All these functions are controlled using the 4 knobs, mixer/menu panel buttons and the on-screen neon cartoon modules. These modules cover everything from synthesis and mixing to effects and sequencing. They are responsible for giving the visual feedback needed from a synthesizer of this size. The Cow CWO frequency shifter and The Monkey drum machine are just a couple of the fan favourite modules. Each module offers precise visual feedback while contributing to the OP-1’s famous quirky charm.
The OP-1’s 4 track tape recorder is a feature that Teenage Engineering believes helps users to be more creatively engaged. Given the number of artists known to use it, namely Childish Gambino, Deadmau5 and Andrew Huang, it’s hard to disagree.

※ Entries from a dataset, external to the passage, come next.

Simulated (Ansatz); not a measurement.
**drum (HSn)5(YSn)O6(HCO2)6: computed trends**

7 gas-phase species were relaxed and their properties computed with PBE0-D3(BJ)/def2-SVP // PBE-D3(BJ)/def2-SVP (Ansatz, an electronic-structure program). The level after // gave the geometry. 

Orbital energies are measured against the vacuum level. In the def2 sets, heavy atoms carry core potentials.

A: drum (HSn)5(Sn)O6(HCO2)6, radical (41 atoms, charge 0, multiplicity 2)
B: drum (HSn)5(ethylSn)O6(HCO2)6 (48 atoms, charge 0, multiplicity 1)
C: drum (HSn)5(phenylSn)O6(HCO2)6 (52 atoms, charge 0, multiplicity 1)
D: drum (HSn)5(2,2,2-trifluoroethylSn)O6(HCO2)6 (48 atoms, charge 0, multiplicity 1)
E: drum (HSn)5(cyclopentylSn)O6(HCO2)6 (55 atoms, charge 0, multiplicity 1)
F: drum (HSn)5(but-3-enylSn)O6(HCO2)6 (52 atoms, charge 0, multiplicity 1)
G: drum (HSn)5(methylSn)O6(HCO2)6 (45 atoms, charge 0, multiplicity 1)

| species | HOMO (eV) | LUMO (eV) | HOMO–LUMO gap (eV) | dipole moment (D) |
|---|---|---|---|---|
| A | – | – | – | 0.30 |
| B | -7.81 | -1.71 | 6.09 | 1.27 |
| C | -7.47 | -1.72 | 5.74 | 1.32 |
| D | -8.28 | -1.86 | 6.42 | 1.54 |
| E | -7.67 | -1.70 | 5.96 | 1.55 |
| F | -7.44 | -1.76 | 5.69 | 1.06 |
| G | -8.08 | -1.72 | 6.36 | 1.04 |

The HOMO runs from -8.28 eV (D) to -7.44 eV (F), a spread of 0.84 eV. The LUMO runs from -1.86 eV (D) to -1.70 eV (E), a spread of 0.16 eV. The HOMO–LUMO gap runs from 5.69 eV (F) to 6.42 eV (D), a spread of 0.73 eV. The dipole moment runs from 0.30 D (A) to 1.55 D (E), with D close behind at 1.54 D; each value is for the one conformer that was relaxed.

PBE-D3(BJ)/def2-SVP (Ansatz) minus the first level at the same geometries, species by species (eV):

Having to scrub back through your recordings to slice up the right part is an experience unmatched by mouse and keyboard. It is this physicality that forces you to perfect your takes or make smarter compositional choices. Above all, it is our limitations that kick our musical creativity into overdrive and the OP-1 understands this exactly.
All In One
The OP-1 could do everything other 2011 synths could do in a unit a fraction of the size. A built-in sampler and microphone meant you could record external audio on the go to be tweaked and played later. At the time having a synth with so many features often meant buying multiple larger systems.
For what models like KORG’s 88-key Kronos workstation had in features, it lacked in portability and intuitive design. The point being, one of the chief virtues of the OP-1 is that it packs a massive amount of creative versatility and horsepower into a pocket-sized device. It’s like a Nintendo Switch, but for crafting beats.
To Infinity and Beyond
The future of the OP-1 came earlier than we could have imagined, in the form of the OP-Z. The OP-Z is a multimedia synthesizer and sequencer released in 2018 that offered musicians an even smaller alternative to the OP-1. Including DMX lighting and Unity 3D motion compatibility, the OP-Z is an effort to break out beyond music to create an all-encompassing audiovisual experience.
Using the OP-Z’s advanced sequencing capabilities, you’re able to program lights or motion graphics synced in real-time. If you wanted to perfectly sync your OP-Z beats to your friend’s latest videogame demo, it has you covered. In essence, the OP-Z is the perfect tool if you want to start pushing your creative limits and integrate visual design into your world of music. But while the OP-1 and OP-Z are often put on the same level, the truth is they are two very different machines.
Frequently Operated Questions
When a discussion about the OP-1 is brought up there always seem to be a few classic questions. People often ask if it is a good beginner’s synth. The answer to this is both yes and no. The OP-1’s intuitive design and compact size make it excellent for those looking to have fun learning the ins and outs of synthesis. In contrast, factors like its hefty price tag contradict this notion. This is especially the case considering other great beginner synth options, the KORG Volca series for example, that are available today.
Some consider the OP-1 to be powerful enough to act as a standalone studio solution. Its ability to sample, sequence and synthesize intuitively makes it a viable alternative to DAWs, especially if you’re keen on hardware rather than software.
Judging by their history until now, Teenage Engineering is a company that is unlikely to stop pushing the creative envelope. The company’s powerful yet quirky OP-1 – guided by limitations, yet immensely capable – is a striking debut and a diminutive classic.